# R integral domain, Q its field of fraction, M R-module with nontrivial annihilator. Is Ext(Q,M) always 0? [duplicate]

Let $R$ be an integral domain, let $Q$ be its field of fractions, and let $M$ be an $R$-module with nontrivial annihilator. Determine if $\mathrm{Ext}_{R}^{n}(Q,M) = 0$ for all $n \geq 0$.

Intuitively, I believe it is true, because the most natural example $R = \mathbb{Z}$, $Q = \mathbb{Q}$, and $M = \mathbb{Z}_m$ looks promising. However, this example is "bad", because $\mathbb{Z}$ is a PID, and therefore divisible is equivalent to injective.

My first thought is constructing a short exact sequence, for example, $0 \to Ann_R(M) \to Q \to M \to 0$ and look at its induced long exact sequence on the cohomology. However, I never succeed. My professor suggests that I should somehow use the fact that $Q$ is the field of fractions, maybe though the fact that $Q$ will kill all the torsions (considering the induced cohomology on $Tor$).
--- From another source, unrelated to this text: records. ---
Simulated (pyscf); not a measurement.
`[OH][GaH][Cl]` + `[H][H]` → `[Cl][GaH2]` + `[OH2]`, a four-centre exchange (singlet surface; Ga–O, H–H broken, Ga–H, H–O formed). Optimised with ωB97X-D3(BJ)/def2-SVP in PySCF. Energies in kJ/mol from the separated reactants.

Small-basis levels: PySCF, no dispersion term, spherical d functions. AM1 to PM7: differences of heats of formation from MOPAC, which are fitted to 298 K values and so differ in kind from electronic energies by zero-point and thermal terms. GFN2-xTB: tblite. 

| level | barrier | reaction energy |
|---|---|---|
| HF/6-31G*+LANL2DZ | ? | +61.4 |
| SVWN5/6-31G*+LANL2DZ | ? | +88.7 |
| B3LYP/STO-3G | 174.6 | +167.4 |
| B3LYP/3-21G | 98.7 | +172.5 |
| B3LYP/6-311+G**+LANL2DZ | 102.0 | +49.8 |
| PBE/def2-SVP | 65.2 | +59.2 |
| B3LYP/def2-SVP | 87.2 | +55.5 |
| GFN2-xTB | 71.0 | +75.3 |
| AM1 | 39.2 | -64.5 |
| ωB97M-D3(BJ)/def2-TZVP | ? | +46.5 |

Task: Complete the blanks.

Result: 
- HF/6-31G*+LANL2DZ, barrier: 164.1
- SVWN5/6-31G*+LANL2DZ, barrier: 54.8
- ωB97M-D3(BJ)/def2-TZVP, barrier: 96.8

Can anyone give me some more suggestions? Thanks!

Let $a \in R$ non-zero with $aM=0$. Since Ext is linear in both variables, we have that multiplication by $a$ on $\operatorname{Ext}^i(Q,M)$ is both an isomorphism and the zero map (since it is an isomorphism on $Q$ and zero on $M$). Of course the Ext group must be zero itself then.